Why Yahoo, once the darling of the internet, couldn't keep up
Company 'did so many things right' for years, but ultimately was unable to match Google and Facebook
It was 1994, the dawn of the World Wide Web — when people talked about surfing online with a browser called Netscape, and before sites like eBay, Hotmail or Craigslist even existed.
By one count, there were fewer than 3,000 websites around the world. Two engineering grad students at Stanford University in California, Jerry Yang and David Filo, decided to create a directory of their favourite ones.
Originally, it was called Jerry's Guide to the World Wide Web, and anyone who successfully applied to have their website added to the listings would get a personalized reply.

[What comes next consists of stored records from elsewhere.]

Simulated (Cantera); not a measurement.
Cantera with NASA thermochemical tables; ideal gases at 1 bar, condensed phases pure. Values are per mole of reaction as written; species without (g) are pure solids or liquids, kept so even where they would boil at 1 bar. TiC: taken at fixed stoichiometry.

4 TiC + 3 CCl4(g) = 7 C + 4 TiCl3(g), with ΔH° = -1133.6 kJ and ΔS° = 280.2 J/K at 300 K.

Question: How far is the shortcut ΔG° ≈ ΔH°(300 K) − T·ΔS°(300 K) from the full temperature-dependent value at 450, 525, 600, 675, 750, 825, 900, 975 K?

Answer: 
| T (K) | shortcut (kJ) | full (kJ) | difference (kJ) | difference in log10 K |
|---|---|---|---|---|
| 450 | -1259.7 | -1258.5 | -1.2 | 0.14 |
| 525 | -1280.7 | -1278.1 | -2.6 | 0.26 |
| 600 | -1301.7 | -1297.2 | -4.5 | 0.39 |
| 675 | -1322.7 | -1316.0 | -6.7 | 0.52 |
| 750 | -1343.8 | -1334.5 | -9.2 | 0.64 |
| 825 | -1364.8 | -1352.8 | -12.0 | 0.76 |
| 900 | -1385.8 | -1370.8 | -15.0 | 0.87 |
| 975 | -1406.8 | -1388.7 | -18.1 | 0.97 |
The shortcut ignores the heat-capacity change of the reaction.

- Verizon confirms takeover of Yahoo's core business
- Yahoo may sell web properties, leaving it as holder of Alibaba and Yahoo Japan
Fast-forward a few years and Yahoo.com, an internet search directory and web portal, had gone public and become one of the pre-eminent companies in the digital economy. It was worth twice the value of Disney, and even after it was pounded by the dot-com crash of 2000-01, Yahoo had enough muscle to try to buy Google in 2002.
"Yahoo did so many things right for so many years," said Seana Meek, an Alberta native who worked for the company from 1999 until 2008.
"It was the internet for a significant portion of the population. Companies like Lycos, Excite and Infoseek came and went, while Yahoo endured."
Greg Sterling, a contributing editor to Search Engine Land, an internet hub for news about the search engine industry, said Yahoo was "the big brand on the internet" at one point.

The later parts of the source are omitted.